It was on the afternoon of 20th August, 2011 that I first walked in a dream-like state through the garden of Hank (Henry) Karcynski’s spice farm ~ Villa Vanilla…and I can scarcely believe it has taken me all this time to write about the my experience, the importance of it and the impact made to the intensity of flavour & colour of my menus from North African, Middle Eastern, Indian, Persian, Thai & Malaysian dishes, the Mediterranean, Latin America, Caribbean, Creole & Cajun specialties.
But then, here I am, composing my experiences whilst siting in the small cabin in the forest, near the Spice Shoppe, just above the small pond and within a 2 minute walk of the viewpoint over-looking pristine, primeval rain forest. It is somehow fitting, after all this time, that I have come to stay for a while to better understand the dynamics of sustainable farming with and within nature and receive yet more inspiration to create new, authentic dishes and craft a diversity of fusion food…take it up another level, explore more taste dimensions.
Without any doubt, Hanks rich, earthy and intensely flavoured produce has added another dimension to the authenticity of my menus. My clients frequently commented on the Sabor Intensiva & subtleties; and frequently followed my footsteps to Villa Vanilla to experience – and purchase – for themselves, once I have related my experiences to them and of their need…being foodies…to find their way there.
My first impression was ”this isn’t a farm…it’s a garden…isn’t it”? Such is the sensitivity of the planting, that Hanks finca is not merely given over to ‘production’. Interwoven with the spice tour route is the epiphyte trail, the myriad of birds, flowers & exotic plants. I had started researching organic spice supplies in Costa Rica immediately after returning from the UK where I established Sabor Intensiva Private Chef Services in the leafy opulence of London’s Grove Park, W4.
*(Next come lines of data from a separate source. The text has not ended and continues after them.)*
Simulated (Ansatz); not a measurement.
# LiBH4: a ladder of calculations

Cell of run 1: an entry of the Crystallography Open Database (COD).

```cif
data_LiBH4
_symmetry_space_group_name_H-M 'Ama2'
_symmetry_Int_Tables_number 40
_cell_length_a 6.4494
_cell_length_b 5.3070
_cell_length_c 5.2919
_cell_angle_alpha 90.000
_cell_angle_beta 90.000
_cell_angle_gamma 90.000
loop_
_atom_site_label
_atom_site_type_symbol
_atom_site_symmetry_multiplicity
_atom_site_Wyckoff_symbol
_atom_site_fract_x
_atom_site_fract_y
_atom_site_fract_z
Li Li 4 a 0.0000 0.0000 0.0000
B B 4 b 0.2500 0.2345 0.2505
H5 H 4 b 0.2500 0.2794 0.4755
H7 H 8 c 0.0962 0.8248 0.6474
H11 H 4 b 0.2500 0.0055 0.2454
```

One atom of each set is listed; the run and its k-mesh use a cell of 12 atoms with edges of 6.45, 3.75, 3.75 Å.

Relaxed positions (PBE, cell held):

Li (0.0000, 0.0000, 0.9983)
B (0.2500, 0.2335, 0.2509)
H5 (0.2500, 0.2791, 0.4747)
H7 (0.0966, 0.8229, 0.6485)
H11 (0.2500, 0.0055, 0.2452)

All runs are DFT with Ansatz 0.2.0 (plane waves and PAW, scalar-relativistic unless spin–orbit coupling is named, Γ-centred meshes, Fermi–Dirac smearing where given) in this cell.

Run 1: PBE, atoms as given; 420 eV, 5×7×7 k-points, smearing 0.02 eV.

This small community of well-traveled internationally successful foodies and bon viveurs frequently called upon my spice alchemy to satisfy their own spice addictions at home with family & friends, as well as corporate entertaining. Later, when I found Villa Vanilla and began blending Hanks’ Red Turmeric, Cinnamon, Peppercorns, Cocoa and Vanilla in to my menus the taste experiences went off-the-scale ~ like Wow!
An increasingly internationally travelled-client base up and down the Pacific coast and on return visits to the UK & Europe and the USA got the Villa Vanilla experience and subsequently made their own way down to Quepos, and up to Villa Nueva via Naranjito…you really can’t craft better testimony than that.
Since that first visit in 2011, another in 2013, I have continues to receive spice deliveries via the Tico national bus carriers. With new additions of Cardamom, Kaffir-Lime & Clove, new dishes with the requisite authenticity and which I can only add with good taste conscience; now feature among my menu options.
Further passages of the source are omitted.